It was day four of a six-day, 2514.9km road trip as a pillion on a Kawasaki Versus 1000 Adventure Tourer, behind my partner, Bruce, with a stop to see my mum along the way.

We’d travelled through varying weather conditions – from snow and rain to warm spring sunshine. Pink and grey galahs peeked out from their nests in a hollow tree and sulphur-crested cockatoos screeched as they flew. Brumbies (Australian wild horses) surprised us in the high country and emus stalked through the plains grasses. Magpies kamikaze-dived at the bike while crows cawed at us from their carrion dinners.

But this day, I was in no mood to notice what was going on around me. I was having trouble just staying in place on the bike.

Gusty winds blustered in from all sides and I hunched my shoulders and hunkered down behind Bruce, hoping to avoid as much of the wind as I could. But there was no escaping it. My head bobbled when gusts of wind caught under my chin and my shoulders ached from bracing myself against a sudden head wind. The weather forecast was for wind wherever we went that day so all I was trying to do was endure the ride, get through the day, and hope that tomorrow would be more settled.

And then it hit me. Not a sudden shift in wind direction but a sudden shift in mindset.

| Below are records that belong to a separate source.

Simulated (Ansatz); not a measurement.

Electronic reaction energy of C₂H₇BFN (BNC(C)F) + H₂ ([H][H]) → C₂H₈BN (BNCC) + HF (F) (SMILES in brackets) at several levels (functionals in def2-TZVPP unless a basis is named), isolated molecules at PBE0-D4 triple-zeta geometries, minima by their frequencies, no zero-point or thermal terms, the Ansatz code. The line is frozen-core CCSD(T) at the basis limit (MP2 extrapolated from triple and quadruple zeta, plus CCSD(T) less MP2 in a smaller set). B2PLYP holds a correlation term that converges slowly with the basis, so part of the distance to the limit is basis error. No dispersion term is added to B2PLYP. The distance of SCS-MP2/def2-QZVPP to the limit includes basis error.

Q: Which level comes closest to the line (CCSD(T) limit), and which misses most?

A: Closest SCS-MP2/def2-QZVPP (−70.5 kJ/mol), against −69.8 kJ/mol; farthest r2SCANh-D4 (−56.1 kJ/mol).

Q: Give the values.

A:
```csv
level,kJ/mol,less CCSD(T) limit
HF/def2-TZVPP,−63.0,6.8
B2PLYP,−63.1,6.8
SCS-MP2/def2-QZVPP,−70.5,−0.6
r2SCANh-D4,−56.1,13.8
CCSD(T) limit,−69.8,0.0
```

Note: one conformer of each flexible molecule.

I recalled the three pillars of my speaking and coaching business – own the past, embrace the present, create the future. In this challenging situation I had forgotten the second principal – not endure the present but embrace it! In that moment, I decided to embrace the present I was experiencing, as difficult as that was.

So, I sat up straight, squared my shoulders and looked straight ahead. And as I did so, I reflected on how those three actions can apply to other situations than bike riding in strong wind.

Sit up straight – any difficult or challenging event or life circumstance can be much better dealt with if I have a good posture. On the back of a bike in strong wind, this means having a strong physical posture. But in other situations, that may mean having the right posture of mind or attitude. Rather than hunkering down and hoping that things will blow over, changing posture or mindset can give us confidence to face the challenges, even if we can’t change the circumstances.

Square my shoulders – being hunched over is a defeatist position. The head is lowered and the shoulders are rounded. But squaring the shoulders, both literally and figuratively, communicates an intention to face the challenges head on. We can choose to be defeated long before we are actually conquered or we can choose to succeed in the face of often overwhelming odds. The choice is ours.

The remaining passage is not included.